Despite the inauspicious start, Penney got huge benefits from the month-long visit because he became familiar with the campus, the city and those associated with the Badgers. It made coming back here in late August a lot easier.

"If I (had) come in in August for the first time and had everything thrown at me, it might have been too much," Penney said. "I knew what routine I would be getting into."

Penney, who is 6-5 and 205 pounds, is advertised as a tremendous outside shooting guard who could help fill the perimeter scoring void created with the departure of guard Sean Mason. Penney played in New Zealand for Tony Bennett, the son of UW coach Dick Bennett. Since Tony Bennett was a terrific three-point shooter while playing for his father at UW-Green Bay, the sense is both men would have a good idea of what Penney can bring to the table.

Penney, armed with a breezy personality and an imitable Down Under accent, has a hard time believing he has been given such an opportunity. "I appreciate everything so much," he said. "It's been a dream of mine since I was 10 years old."

Growing up, Penney was active in rugby, cricket, tennis and volleyball. But he eventually fell in love with basketball and developed a knack for its demands while at Westlake Boys High School. "As time went on, I just wanted to come to the states -- the big America -- and see what it was like to live here," he said.

First impressions have been good.

"It's like back home," Penney said. "The people are really nice, at least the ones I've met so far. Everything about it has a real homey feel to it."

Penney wants to major in landscape architecture. He also wants to see what it will be like to play before 17,000 fans at the Kohl Center because the largest crowd Penney has seen to date was the 4,000 that showed up for a tournament game in Taiwan.

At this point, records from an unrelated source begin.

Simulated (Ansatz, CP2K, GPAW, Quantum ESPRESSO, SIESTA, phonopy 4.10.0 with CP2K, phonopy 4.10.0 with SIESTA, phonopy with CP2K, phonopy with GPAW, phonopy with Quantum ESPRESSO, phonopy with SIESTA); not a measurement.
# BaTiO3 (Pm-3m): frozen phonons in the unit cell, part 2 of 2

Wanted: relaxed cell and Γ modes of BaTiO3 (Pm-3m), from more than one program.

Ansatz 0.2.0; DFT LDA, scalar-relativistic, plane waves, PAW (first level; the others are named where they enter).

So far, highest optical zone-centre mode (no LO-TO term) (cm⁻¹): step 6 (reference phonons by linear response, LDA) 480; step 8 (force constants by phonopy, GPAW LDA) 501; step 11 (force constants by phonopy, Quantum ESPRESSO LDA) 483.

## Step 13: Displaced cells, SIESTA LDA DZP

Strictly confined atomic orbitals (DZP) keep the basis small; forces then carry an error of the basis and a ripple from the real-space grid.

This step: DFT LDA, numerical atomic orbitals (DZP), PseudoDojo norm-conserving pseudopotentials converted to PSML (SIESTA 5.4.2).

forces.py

"Oh, it will be awesome, mate," he said.

Penney said his mother, Marie, is in charge of keeping the lines of communication open between Madison and Auckland.

"Mom calls me," said Kirk, the baby of the family behind brother Rodd and sister Lara. "I can't afford to go home, simple as that. I miss home dearly, but I can't dwell on that."

There has been talk that his father, Paul, might come to the U.S. to see Kirk play this year. "I hope he can because I'd love to share it with him," Kirk said.

UW opens the season Nov. 6 with an exhibition game against the California All-Stars at the Kohl Center. Between now and then, Penney will look to assert himself. "I have my own goals," he said. "If it goes my way, it does and I'll try and make it happen. But you never know. I'm working as hard as I can and we'll see where it takes me." An artist in the making The third face in the picture was very nearly a no-show. At one point during the recruiting process, Nina Smith had a pen in her hand, fully intent on signing a national letter of intent to attend Tennessee. This is the same young woman who cried on the trip to Knoxville, Tenn., complaining that she had no desire to even visit the campus of the six-time NCAA women's basketball champions. Smith went because UW coach Jane Albright, of all people, told her to.

"I went down there and just got caught up in it," said Smith, a 6-4 center and the most sought-after recruit in the nation last year. "It was a football weekend, a basketball weekend and everything was happening. I almost signed."

Her father, James, intervened. "He said, 'You are not doing this,' " Nina said. "He was yelling. I said I know what I want to do. He said no. I told (Lady Vols coach) Pat Summitt I would go home and make a decision."

Nina had an awakening on the trip home. "I don't think I hugged my dad or thanked him enough for stopping me," she said.

Smith spent a portion of the summer in Madison, taking two classes and dealing with her first major onset of homesickness. While being away from her parents and older sister Felicia is getting a bit easier, there is a ways to go.

"I think it's going to take a while," Smith said. "This is all new for me, like I'm starting on a new level and I'm a freshman again. I'm in a new place around people that I don't really know. (Contrary) to popular belief, I'm really shy. Everyone thinks I'm wild and outgoing, but I'm this shy school dork."

Smith is best known for her basketball skills, but she has another blossoming talent. Last spring, unbeknownst to Smith, her high school art teacher arranged to have a collection of Smith's portrait and landscape paintings put on display at a Waterloo gallery. Two were sold. "My art teacher told me I could do this the rest of my life," Smith said.

For now, painting serves as a diversion for Smith, who plans to major in sociology with a minor in art. Basketball is her focal point and Smith knows a great deal of public fuss awaits her UW debut Nov. 9 against Athletes In Action at the Kohl Center.

"It comes with the territory," Smith said of the attention. "This is what I chose to do and whatever happens I have to take it with a grain of salt. It just makes me nervous because now I have something to prove to people. It's not I like don't know if I can do it or not, but it's in the back of my mind."

Smith got a taste of what the local spotlight can be like during her summer stay in Madison. "Rumors have already started about me," she said.

For instance?

"I'm a party girl. I'm gay," Smith said, ticking off the list of unfounded gossip items that have made their way back to her. "There was one that I was seeing Ron Dayne."

Smith laughed out loud at that one. "I met him once," she said of the star tailback for the UW football team. The two found themselves talking about the pitfalls of being in the public eye.

"He told me, 'It's going to be hard. There's going to be people who are going to talk about you. There's going to be people who spread lies about you and everybody's going to believe it and there's nothing you can do about it,' " Smith said. "That's hard because I take things so personally."

Her mother, Bev, has recited the you're-a-role-model speech to Nina many times.

"I know I can't go out and party like everybody else here," Nina said. "I can't skip classes like everyone else here. There's people watching and there's people expecting things, expecting better of me than that."